VXLAN Underlay Design: BI-DIR PIM, TRM, and Where Ingress Replication Falls Short
If you're designing a VXLAN EVPN fabric, one of the first decisions you'll make is how to handle BUM flooding across the underlay. BUM stands for Broadcast, Unknown unicast, and Multicast. The unknown unicast piece is when a VXLAN Tunnel EndPoint (VTEP) receives a frame destined for a MAC address it doesn't have in its table, it can't make a forwarding decision, so it floods the frame to every VTEP in that broadcast domain and hopes the destination responds if it exists. That response teaches the fabric where the host lives, and future frames get forwarded directly as known unicast. BUM flooding is the mechanism that keeps the fabric from dropping traffic while the control plane catches up. Most guides jump straight to "use Ingress Replication, it's simpler" and honestly, for a lot of deployments that's fine. But if you don't understand why the multicast underlay exists and what TRM adds on top of it, you'll hit a wall the moment a tenant needs L3 multicast. This post walks through BI-DIR PIM, how TRM sits on top of it, and where Ingress Replication actually breaks down.
The Underlay's Job
The VXLAN underlay doesn't know or care about tenant VRFs, VNIs, or what's inside those encapsulated frames. VXLAN's job is to get encapsulated VXLAN packets from one VTEP to another. For known unicast that's straightforward because you should have a route between VTEPs where that host is located. The complexity comes from BUM traffic, which by definition needs to reach every VTEP participating in a given VNI.

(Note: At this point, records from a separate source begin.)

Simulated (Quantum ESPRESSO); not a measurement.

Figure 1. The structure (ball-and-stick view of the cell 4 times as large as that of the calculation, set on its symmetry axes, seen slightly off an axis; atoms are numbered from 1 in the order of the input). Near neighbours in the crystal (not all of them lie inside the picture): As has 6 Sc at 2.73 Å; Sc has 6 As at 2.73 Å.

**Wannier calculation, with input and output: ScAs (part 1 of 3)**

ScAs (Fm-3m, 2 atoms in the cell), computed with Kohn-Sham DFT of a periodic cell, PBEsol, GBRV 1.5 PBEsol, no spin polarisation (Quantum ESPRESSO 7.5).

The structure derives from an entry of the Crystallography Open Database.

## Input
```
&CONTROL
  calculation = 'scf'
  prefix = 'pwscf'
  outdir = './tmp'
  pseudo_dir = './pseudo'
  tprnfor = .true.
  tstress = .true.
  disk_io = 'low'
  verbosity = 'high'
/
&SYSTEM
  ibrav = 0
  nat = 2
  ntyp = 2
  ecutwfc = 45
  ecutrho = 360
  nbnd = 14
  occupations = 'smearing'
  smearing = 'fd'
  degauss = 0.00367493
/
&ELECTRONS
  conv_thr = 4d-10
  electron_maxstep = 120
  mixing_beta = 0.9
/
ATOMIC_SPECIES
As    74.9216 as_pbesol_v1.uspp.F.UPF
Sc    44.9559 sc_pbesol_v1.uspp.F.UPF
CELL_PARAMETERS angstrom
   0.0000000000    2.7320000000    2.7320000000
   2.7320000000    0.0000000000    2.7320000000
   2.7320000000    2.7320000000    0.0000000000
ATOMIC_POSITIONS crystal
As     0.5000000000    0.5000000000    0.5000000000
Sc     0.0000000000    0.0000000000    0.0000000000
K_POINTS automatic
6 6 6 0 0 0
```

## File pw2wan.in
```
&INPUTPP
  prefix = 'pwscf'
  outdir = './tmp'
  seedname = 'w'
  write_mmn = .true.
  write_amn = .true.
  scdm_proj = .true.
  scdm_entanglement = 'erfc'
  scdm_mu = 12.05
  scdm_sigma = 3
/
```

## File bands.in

You have two choices for how to handle that replication:
- Let the underlay do it via IP multicast (PIM)
- Make the ingress VTEP do it via individual unicast copies (Ingress Replication)
Both solve BUM flooding. They diverge significantly in how they scale and what additional use cases they support.
BI-DIR PIM: How It Actually Works
BI-DIR PIM builds a single shared tree rooted at the Rendezvous Point (RP). Unlike PIM-SM, there's no per-source Shortest Path Tree and no SPT switchover. All traffic flows bidirectionally along the shared tree. This makes it well-suited to the many-to-many replication pattern you get in a VXLAN fabric where any VTEP can be both a source and a receiver. Also, BI-DIR PIM doesn't require each multicast router to know the shortest path back to each (Source (S), Group (G)).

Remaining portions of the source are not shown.